Question

If ( x + iy )( 3 – 4i ) = 5 + 12i, then find the value $\sqrt{{{x}^{2}}+{{y}^{2}}}$.

Answer 1

Hint: First we will multiply the two complex numbers and write it in the form of a + ib and then we will compare it with the right hand side of the equation and after that we find the value of x and y after that we will put it in the given equation to find it’s value.

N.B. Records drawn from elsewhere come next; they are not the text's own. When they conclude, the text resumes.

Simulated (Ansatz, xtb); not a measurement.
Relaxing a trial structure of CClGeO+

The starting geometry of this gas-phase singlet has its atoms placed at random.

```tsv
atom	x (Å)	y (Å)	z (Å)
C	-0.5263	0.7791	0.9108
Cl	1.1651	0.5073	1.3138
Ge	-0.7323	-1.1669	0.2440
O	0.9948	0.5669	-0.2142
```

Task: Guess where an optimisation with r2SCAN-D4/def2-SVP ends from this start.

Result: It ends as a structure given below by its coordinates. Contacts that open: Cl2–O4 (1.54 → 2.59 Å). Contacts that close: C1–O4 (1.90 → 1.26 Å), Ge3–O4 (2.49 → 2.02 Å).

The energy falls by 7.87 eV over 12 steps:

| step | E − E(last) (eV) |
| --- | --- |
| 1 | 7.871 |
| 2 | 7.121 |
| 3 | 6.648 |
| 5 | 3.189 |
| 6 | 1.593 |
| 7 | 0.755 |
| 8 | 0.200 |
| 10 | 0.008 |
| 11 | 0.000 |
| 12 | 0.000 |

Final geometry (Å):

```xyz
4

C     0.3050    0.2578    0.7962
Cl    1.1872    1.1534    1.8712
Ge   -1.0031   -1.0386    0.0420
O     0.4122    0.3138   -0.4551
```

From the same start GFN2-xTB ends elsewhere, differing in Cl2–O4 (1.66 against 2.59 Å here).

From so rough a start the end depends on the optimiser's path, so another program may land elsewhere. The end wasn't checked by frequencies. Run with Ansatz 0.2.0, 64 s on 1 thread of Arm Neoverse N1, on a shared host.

Complete step-by-step answer:
So, let’s start by multiplying the two complex number,
$\begin{aligned} & \left( x+iy \right)\left( 3-4i \right) \\\ & =\left( 3x-4xi+3yi+4y \right) \\\ & =\left( 3x+4y \right)+\left( 3y-4x \right)i \\\ \end{aligned}$
Now we have converted it in the form of a + ib,
Now we will compare it with 5 + 12i.
Therefore, after comparing we get,
$\begin{aligned} & \left( 3x+4y \right)=5\text{ }..............\text{ (1)} \\\ & \left( 3y-4x \right)=12\text{ }..............\text{ (2)} \\\ \end{aligned}$
Now we will solve this two equations to find out the value of x and y:
Multiplying equation (1) by 4 and multiplying equation (2) by 3 and then adding them we get,
$\begin{aligned} & \left( 12x+16y \right)+\left( 9y-12x \right)=20+36 \\\ & 25y=56 \\\ & y=\dfrac{56}{25} \\\ \end{aligned}$
Now putting this in equation (2) we get,
$\begin{aligned} & 4x=3y-12 \\\ & 4x=3\left( \dfrac{56}{25} \right)-12 \\\ & x=\dfrac{42}{25}-3 \\\ & x=\dfrac{33}{25} \\\ \end{aligned}$
Now we have calculated both the values of x and y,
Now we will substitute these values in $\sqrt{{{x}^{2}}+{{y}^{2}}}$.
Hence, it’s value is:
$\begin{aligned} & =\sqrt{{{\left( \dfrac{56}{25} \right)}^{2}}+{{\left( \dfrac{33}{25} \right)}^{2}}} \\\ & =\dfrac{\sqrt{{{56}^{2}}+{{33}^{2}}}}{25} \\\ & =\dfrac{65}{25} \\\ & =\dfrac{13}{5} \\\ \end{aligned}$
Hence, the answer to this question is $\dfrac{13}{5}$.

Note: To solve this question one should be able to write any combination of complex numbers in the form of a + ib. While comparing one should be careful to choose which is the shortest way to solve those two equations to get the values of x and y.